In an evening where both acts used modern technologies to
enhance and augment their performances the audience were
treated to some international boundary-pushing music for
some serious, entertaining and captivating listening. The artists
expand their compositions by capturing non-musical sounds.
The composers have bypassed traditional notes and
instruments and created music that is adding to and broadening the
jazz idiom. The contrast between the music and the location was
very pronounced as these innovative concerts were performed in
a spacious and very traditional church.

First up was an Italian duo performing their NuovoMondo
Symphonies Debora Petrina and Giovanni Mancuso have
described themselves as the protagonists of an imaginary,
ethnomusicological and pata-physical explorations in an
unknown world, where they can discover landscapes,
cities, and bizarre inhabitants. Debora plays keyboards, makes
vocalisations, sings in unknown languages, expressively uses
her body as an artistic vehicle, appends digital sound and plays
some added instruments. Giovanni plays piano, synthesizer and
controls some of the digital augmentations. This complex and richly
varied music is accompanied by a collage of 1930s silent films,
Super 8 home movies and expedition documentaries.

Debora’s singing ranges from incandescently beautiful melodies to
discordant but fascinating vocalisations, and piano and keyboards
have a similar diversity. The discrepancy is both engaging and
awesome. The accompanying incongruous films add to the diversity
and enchantment.

The second concert, Caroline Davis’ Alula, featured Caroline on
saxophone, Noah Garabedian on electric bass, and Eliza Salem on
drums. Caroline has said her aim is to provide creative reflection on
the injustices present in the justice and prison system of America. It
highlights the strength of those who have been, and those who
are still incarcerated.

The music of the trio is enhanced by digitised and looped feeds of
Caroline’s saxophone along with voices taken from interviews,
mediaand podcasts. Snippets included, “There are more guns in
this country (USA) than people,” and “My sisters in this criminal
justice system.” These snippets only created an impression of the
message she wanted to make. A gentle consciousness raising
earworm is better than an explicit didactic diatribe. It is even
better when it is overlaid on engaging and skilful jazz.
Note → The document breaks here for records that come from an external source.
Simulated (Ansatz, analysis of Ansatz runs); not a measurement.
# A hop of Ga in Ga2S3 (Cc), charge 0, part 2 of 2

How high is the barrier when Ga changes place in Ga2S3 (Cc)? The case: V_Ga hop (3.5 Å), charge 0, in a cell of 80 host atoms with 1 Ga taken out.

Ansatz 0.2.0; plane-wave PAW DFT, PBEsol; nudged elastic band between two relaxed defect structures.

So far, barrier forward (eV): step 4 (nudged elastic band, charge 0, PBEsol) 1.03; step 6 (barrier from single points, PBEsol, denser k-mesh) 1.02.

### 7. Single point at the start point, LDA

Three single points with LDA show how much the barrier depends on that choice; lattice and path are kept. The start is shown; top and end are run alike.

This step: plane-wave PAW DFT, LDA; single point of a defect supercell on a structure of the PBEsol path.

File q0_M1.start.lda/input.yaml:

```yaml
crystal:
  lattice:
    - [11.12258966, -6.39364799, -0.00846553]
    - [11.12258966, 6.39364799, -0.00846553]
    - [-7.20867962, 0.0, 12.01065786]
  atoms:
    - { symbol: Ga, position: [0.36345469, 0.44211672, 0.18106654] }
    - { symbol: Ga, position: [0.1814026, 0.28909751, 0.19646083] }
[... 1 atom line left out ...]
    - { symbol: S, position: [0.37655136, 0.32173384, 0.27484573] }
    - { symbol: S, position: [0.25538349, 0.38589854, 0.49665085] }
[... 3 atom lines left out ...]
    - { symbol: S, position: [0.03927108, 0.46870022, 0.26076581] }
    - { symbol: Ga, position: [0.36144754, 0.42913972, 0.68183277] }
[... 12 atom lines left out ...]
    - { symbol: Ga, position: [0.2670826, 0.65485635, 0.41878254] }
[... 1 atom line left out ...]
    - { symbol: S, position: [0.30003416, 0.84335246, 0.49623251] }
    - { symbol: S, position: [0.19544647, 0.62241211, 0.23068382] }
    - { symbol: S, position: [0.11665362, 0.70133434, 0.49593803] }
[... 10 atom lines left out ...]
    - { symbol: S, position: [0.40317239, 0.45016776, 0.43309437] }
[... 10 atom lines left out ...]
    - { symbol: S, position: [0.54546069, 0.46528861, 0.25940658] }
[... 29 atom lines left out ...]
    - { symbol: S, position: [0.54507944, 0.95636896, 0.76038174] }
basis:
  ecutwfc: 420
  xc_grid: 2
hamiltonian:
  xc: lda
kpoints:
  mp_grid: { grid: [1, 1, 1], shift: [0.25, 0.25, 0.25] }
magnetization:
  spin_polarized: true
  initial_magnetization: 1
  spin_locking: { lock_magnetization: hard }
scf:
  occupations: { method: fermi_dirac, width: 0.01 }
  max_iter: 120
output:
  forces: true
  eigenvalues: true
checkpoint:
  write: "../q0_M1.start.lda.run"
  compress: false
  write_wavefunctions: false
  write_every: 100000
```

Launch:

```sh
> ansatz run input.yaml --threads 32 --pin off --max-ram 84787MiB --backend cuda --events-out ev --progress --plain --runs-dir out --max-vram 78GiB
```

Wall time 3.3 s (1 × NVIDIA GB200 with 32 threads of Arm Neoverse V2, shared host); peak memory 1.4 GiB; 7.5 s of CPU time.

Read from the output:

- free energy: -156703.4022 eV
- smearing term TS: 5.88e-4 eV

Some of cases of imprisonment she wishes to highlight are Jalil
Muntaqim, who was part of the Black Panther Party, Keith Lamar
who has spent 33 years on death row, and Joyce Ann Brown who
was wrongfullyimprisoned for 9 years. She performed “and yet it
moves” her song about the astronomer Galileo who was
imprisoned for heresy and refusing to recant, highlighting the
fact that injustice is nothing new.

Caroline Davis, Debora Petrina and Giovanni Mancuso,
performed at St Stephens Uniting Church, 197 Macquarie
Street, Sydney as part of the Sydney International Women’s
Jazz Festival, presented by SIMA (Sydney Improvised Music
Association). Debora Petrina and Giovanni Mancuso
performed with support from Italian Cultural Institute of
Sydney. The festival runs until 5th November and includes
a rich and diverse program and is highly recommended.